THEORY PROBLEMS AND SOLUTIONS IN VECTOR

Question 1 :

If D and E are the midpoints of the sides AB and AC of a triangle ABC, prove that BE vector + DC vector = (3/2) BC vector.

Solution :

OA vector  =  a vector,

OB vector  =  b vector,

OC vector =  c vector

Since D is the midpoint of the side AB,

OD vector  =  (a vector + b vector)/2

Since E is the midpoint of the side AC,

OE vector  =  (a vector + c vector)/2

BE vector  =  OE vector - OB vector

= [(a vector + c vector)/2] - b vector

=  (a vector + c vector - 2b vector)/2   ----(1)

DC vector  =  OC vector - OD vector

= c vector - [(a vector + b vector)/2]

=  (2c vector - a vector - b vector)/2  -----(2)

(1) + (2)

  =  (a vector+c vector-2b vector)+(2c vector-a vector-b vector) / 2

  =  (-3b vector + 3c vector) / 2

  =  (3/2) (c vector - b vector)

  =  (3/2) (OC vector - OB vector)

  =  (3/2)  BC vector 

Hence it is proved.

Question 2 :

Prove that the line segment joining the midpoints of two sides of a triangle is parallel to the third side whose length is half of the length of the third side.

Solution :

In triangle ADE,

AD vector + DE vector  =  AE vector

DE vector  =  AE vector - AD vector   ---(1)

E is the midpoint of the side AC

So, AE  =  EC

AE  =  (1/2) AC vector

D is the midpoint of the side AB

So, AD  =  DC

AD  =  (1/2) AB vector

By applying the value of AE and AD, we get

DE vector  =  [(1/2) AC vector] - [(1/2) AB vector]

DE vector  =  (1/2) [AC vector - AB vector]  ---(2)

In triangle ABC,

AB vector + BC vector  =  AC vector

  BC vector  =  AC vector - AB vector

By applying the value of BC vector in (2), we get

DE vector  =  (1/2) BC vector

Hence the sides DE and BC are parallel.

Question 3 :

Prove that the line segments joining the midpoints of the adjacent sides of a quadrilateral form a parallelogram.

Solution :

Given : ABCD is a quadrilateral

E, F, G and H are midpoints of the sides AB, BD, DC and CA respectively.

In triangle ABC :

AB vector + BD vector  =  AC vector  ---(1)

In triangle AEH :

AE vector + EH vector  =  AH vector

EH vector  =  AH vector - AE vector

Instead of AH vector, we may write (1/2) AC vector. Instead of AE vector, we may write (1/2) AB vector.

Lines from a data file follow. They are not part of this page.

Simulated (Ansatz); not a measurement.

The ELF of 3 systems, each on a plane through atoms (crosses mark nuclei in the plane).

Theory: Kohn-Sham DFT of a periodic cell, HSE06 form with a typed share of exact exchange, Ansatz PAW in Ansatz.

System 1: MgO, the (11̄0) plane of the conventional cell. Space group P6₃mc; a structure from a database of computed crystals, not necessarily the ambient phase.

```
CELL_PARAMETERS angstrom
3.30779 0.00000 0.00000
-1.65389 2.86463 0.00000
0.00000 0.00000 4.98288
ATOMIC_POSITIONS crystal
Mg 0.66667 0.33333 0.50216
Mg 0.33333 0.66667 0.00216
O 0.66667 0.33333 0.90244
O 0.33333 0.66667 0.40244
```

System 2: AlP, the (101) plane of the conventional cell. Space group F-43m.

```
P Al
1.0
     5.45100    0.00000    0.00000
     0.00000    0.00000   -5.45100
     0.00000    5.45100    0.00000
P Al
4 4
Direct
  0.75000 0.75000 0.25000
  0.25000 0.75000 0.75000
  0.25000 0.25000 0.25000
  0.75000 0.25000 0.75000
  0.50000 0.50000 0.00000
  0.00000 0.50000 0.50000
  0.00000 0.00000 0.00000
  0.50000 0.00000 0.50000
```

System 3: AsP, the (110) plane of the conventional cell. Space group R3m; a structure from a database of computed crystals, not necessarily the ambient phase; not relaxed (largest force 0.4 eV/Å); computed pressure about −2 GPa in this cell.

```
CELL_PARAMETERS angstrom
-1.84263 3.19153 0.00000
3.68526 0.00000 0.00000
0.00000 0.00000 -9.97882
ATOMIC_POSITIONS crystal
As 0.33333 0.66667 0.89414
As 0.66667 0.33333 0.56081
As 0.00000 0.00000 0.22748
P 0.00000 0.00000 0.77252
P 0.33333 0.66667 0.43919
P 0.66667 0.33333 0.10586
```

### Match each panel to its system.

EH vector  =  (1/2) AC vector - (1/2) AB vector

    =  (1/2) [AC vector - AB vector]

From (1), we get 

BD vector  =  AC vector - AB vector

EH vector  =  (1/2) BD vector  ----(A)

Hence we conclude that the sides BD and EH are parallel.

Now, let us consider the triangle BCD and triangle FCG

BC vector + BD vector  =  CD vector  ---(2)

In triangle FCG

FC vector + FG vector  =  CG vector

FG vector  =  CG vector - FC vector

=  (1/2)CD vector - (1/2)BC vector

=  (1/2) [CD vector - BC vector]

From (2),

CD vector - BC vector  =  BD vector

=  (1/2) BD vector-----(B)

From (A) and (B), EFGH is a parallelogram.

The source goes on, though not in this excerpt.